One of the personally worn video camera that is being tested by the Edmonton Police Service (EPS).
Credits: TOM BRAID/QMI AGENCY
Citizens expressed concerns over police maintaining control of the video tape and how it would be used. Others were troubled by the police's ability to turn on the cameras at flattering times and turn them off at their own discretion.
Now, Edmonton police will be putting the technology to the test with 20 body-mounted cameras to be worn and tested by officers throughout the next year.
Alberta's privacy commissioner said it was notified by police about the pilot project, but it's too soon to tell whether it will raise any privacy concerns.
Linda McKay, executive director of the Alberta Civil Liberties Research Centre, foresees the same concerns that were raised in Victoria.

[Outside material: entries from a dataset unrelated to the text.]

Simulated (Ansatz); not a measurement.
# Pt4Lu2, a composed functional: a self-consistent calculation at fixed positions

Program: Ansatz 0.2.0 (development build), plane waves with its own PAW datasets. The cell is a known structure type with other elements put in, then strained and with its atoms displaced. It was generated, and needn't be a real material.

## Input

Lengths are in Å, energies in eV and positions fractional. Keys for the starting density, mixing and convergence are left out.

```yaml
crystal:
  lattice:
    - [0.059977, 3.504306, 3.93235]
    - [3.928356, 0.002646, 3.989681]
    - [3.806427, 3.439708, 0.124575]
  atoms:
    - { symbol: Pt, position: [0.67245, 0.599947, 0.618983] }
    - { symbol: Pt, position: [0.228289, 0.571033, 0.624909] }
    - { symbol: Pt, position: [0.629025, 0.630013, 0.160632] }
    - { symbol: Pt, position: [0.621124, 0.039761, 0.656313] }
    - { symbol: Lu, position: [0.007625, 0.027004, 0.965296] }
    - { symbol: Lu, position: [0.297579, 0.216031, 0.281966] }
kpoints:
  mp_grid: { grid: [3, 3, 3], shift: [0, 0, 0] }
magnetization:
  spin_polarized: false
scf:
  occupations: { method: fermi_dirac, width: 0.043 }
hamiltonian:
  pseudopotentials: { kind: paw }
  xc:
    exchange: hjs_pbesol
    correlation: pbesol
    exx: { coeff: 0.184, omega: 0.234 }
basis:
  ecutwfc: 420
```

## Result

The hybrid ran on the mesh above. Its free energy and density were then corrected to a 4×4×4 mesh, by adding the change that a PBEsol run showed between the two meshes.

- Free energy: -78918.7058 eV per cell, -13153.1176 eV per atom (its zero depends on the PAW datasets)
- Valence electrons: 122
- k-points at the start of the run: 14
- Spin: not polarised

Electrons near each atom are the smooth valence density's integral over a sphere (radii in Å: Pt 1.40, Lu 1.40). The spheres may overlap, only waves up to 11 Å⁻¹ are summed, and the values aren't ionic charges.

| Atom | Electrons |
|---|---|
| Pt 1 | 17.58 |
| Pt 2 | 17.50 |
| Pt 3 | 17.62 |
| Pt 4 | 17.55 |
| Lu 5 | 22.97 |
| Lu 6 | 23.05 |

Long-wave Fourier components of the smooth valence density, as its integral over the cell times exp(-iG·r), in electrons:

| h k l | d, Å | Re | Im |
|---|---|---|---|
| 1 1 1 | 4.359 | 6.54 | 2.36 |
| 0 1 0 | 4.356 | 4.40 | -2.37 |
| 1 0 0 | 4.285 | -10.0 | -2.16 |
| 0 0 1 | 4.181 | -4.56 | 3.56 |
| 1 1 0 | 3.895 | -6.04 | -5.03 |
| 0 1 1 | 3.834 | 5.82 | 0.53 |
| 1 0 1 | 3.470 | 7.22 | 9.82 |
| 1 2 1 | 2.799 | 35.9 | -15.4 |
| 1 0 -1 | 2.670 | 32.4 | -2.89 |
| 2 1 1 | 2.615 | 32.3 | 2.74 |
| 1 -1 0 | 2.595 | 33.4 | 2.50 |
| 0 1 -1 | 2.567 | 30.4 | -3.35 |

"In the fairness of the public, the police officer should not be able to have full control of the video so they can turn it off when they want to or erase the tapes," said McKay. "It has to either run all the time or it doesn't run at all."
From July 1, 2009 to Oct. 30, 2009, the Victoria Police Department tested two kinds of recording equipment. Officers assigned to either foot or bicycle patrols were responsible for testing the four sets of BMV equipment, sometimes referred to as head cameras. Video cameras were installed in three police cars and one police motorcycle.
According to a report by the police department on the study, once a recording was made it was downloaded to a server in a format that prevented it from being modified or deleted. Some of the recordings formed part of the evidence submitted to Crown counsel for charge approval. A total of 39 reports were submitted to the Crown during the testing period.
The study found the use of BMV reduces officer complaints significantly, increases guilty pleas in court and documents the conduct of the police officer and the public in a manner that surpasses the quality of later court testimony based on officer note taking. The cost, however, played a significant factor in the decision to pass on the technology at this time.
Edmonton lawyer Tom Engel, chairman of the Criminal Trial Lawyer's Association policing committee, welcomes the technology with open arms.
He said the association has been lobbying city police for years to adopt the technology, along with video cameras in police cars like that ones used by the RCMP.
"It's going to save all sorts of costs and delays in the criminal justice system because prosecutors and defence lawyers and judges will have that independent record. It will probably result in more guilty pleas and more charges being withdrawn," said Engel, who doesn't see any problems with police turning the video off and on themselves as long as they have strict policies in place like the RCMP.
"If the officer chooses not to use it, that officer is going to have a problem."